Developers used XML files to define gadgets. Gadgets could also have translations into several languages, which developers stored in separate XML files (one file for each language), and the Gadget definition file had a list that told which translation file goes with which language.

Every time someone wanted to see a Gadget, the server had to download its XML definition file, parse it, download the required translation file, and parse it, too. Some Gadgets had millions of users, so the server would need to download and parse the same files over and over again. To avoid that, the Gadget Server had a cache.

A cache is a data structure that stores the result of an operation to avoid having to perform that operation repeatedly. In the case of the Gadget Server, the cache stored previously downloaded and parsed XML files. Whenever the server needed a file, it checked if it was already stored there and ready for use. Otherwise, the server would download and parse the file and cache the result to avoid doing that work again later.

My initial theory was that, somehow, the cache could be mixing up the traditional and simplified Chinese translation files. I spent several days inspecting the code and the cached contents, but I couldn’t see any problem. As far as I could tell, the XML file cache’s implementation was correct and worked flawlessly. I would have sworn that the Gadget couldn’t be displayed in the wrong language if I hadn’t seen it myself.

While I inspected the code, I also tried reproducing the problem on my workstation. Production servers would get “stuck” on simplified or traditional Chinese for a few minutes; however, this never happened when I ran the server on my workstation: I would send mixed requests and get mixed responses. Therefore, I couldn’t reproduce the bug in a controlled environment.

That’s why I made a drastic decision: I would attach a debugger to a server in the production network and reproduce the bug there.

Surely enough, I wouldn’t do it on a production server. At the time, we owned several types of servers, not just production servers, that received regular user requests. We also had sandbox servers with no external users; instead, they were there so that iGoogle and other Gadget-using services could perform tests without affecting users. I wouldn’t attach a debugger to a production server and risk affecting external users; I would do it on a sandbox server.

I chose a sandbox server, prepared it, attached a debugger to it, reproduced the bug, investigated it, and, finally, cleaned up and left everything the way it was before. After my investigation, I confirmed that, just as I’d thought, it was a caching problem, but not the caching problem I had expected.

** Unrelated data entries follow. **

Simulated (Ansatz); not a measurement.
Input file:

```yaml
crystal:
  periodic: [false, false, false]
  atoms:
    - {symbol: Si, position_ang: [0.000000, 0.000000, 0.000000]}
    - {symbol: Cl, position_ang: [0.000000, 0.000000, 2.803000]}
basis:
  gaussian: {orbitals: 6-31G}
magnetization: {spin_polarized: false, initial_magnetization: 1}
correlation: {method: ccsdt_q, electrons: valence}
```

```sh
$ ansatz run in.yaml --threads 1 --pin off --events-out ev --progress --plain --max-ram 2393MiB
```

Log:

According to my theory, the program would go to the cache to get the file with the traditional Chinese translation, and it would return the wrong file. I wanted to set a breakpoint before the XML file request and see what happened. Surprisingly, the caching system worked correctly: the program requested the traditional Chinese translation file and that’s what the cache provided. The problem had to be somewhere else.

After getting the translation, the program applied it to the Gadget. In translated Gadgets, the definition file didn’t include any text in any language; instead, it had placeholders that the server would replace with text from the translation file. That’s what happened: the server took the XML definition file, looked for the placeholders, and wherever one appeared, replaced it with the corresponding text in traditional Chinese script.

The next step was to parse the resulting XML file.

The unit conversion Gadget had many users, many of whom used the traditional Chinese translation. To serve them, after replacing the placeholders with Chinese text, the server would have to parse the same resulting XML file over and over again. Since the server would have to parse the same XML several times a day, it used a cache to avoid doing all that redundant work. And I had no idea that this cache existed!

That was the cache that gave the wrong result: it would get an XML file with traditional Chinese text and return the result of parsing the same XML file but with simplified Chinese text.

Now, I needed to figure out why that happened.

Caches work by associating a key with a value. For example, the first cache I talked about in this story, which avoided downloading and parsing the same XML files repeatedly, used the file’s URL as the key and the parsed file as the value.

This new cache used a byte array representation of the XML file as its key. The server called the String.getBytes() function to obtain this representation; this function converts a text string to a byte array using the default encoding.

On my workstation, the default encoding was UTF-8. This encoding converts each Chinese character into two or three bytes. For example, UTF-8 represents the string “你好” as the bytes {0xe4, 0xbd, 0xa0, 0xe5, 0xa5, 0xbd}.

On the servers, however, the default encoding was US-ASCII, a very old encoding (1963) that only supports the characters used in the English language, so it can’t encode Chinese characters. Whenever getBytes() finds a character it can’t encode, it replaces it with a question mark. Therefore, the string “你好” is encoded as “??”.

That’s where the problem was: when the server, which used US-ASCII, generated a key, it would consist of an XML file with every Chinese character replaced with a question mark. Since traditional and simplified Chinese translations used the same number of characters, even if the characters were different, the keys always turned out identical, so the server would use the value in the cache, even if it happened to be for the wrong Chinese script.

This problem wasn’t reproducible on my workstation since it used UTF-8, which supports Chinese characters. Therefore, the keys differed, and the cache would return the correct value.

After several weeks of trying this and that, inspecting the code, fighting the cache, and, finally, taking desperate measures, the solution for this bug was to fix all calls to getBytes() so they’d use the UTF-8 encoding explicitly.

This story started as an international spy plot and ended by changing a function to specify the encoding. I guess it’s a bit of an anticlimactic ending. Still, at least all the team members were happy not to have to testify for the US Congress.

This episode taught me the importance of always specifying the parameters the program depends on and never making anything implicit or dependent on the environment. Our server had a bug because it relied on a different configuration parameter in our workstations and production; if we had specified the UTF-8 encoding explicitly from the beginning, this would have never happened to us.

And I wouldn’t have an interesting story to tell.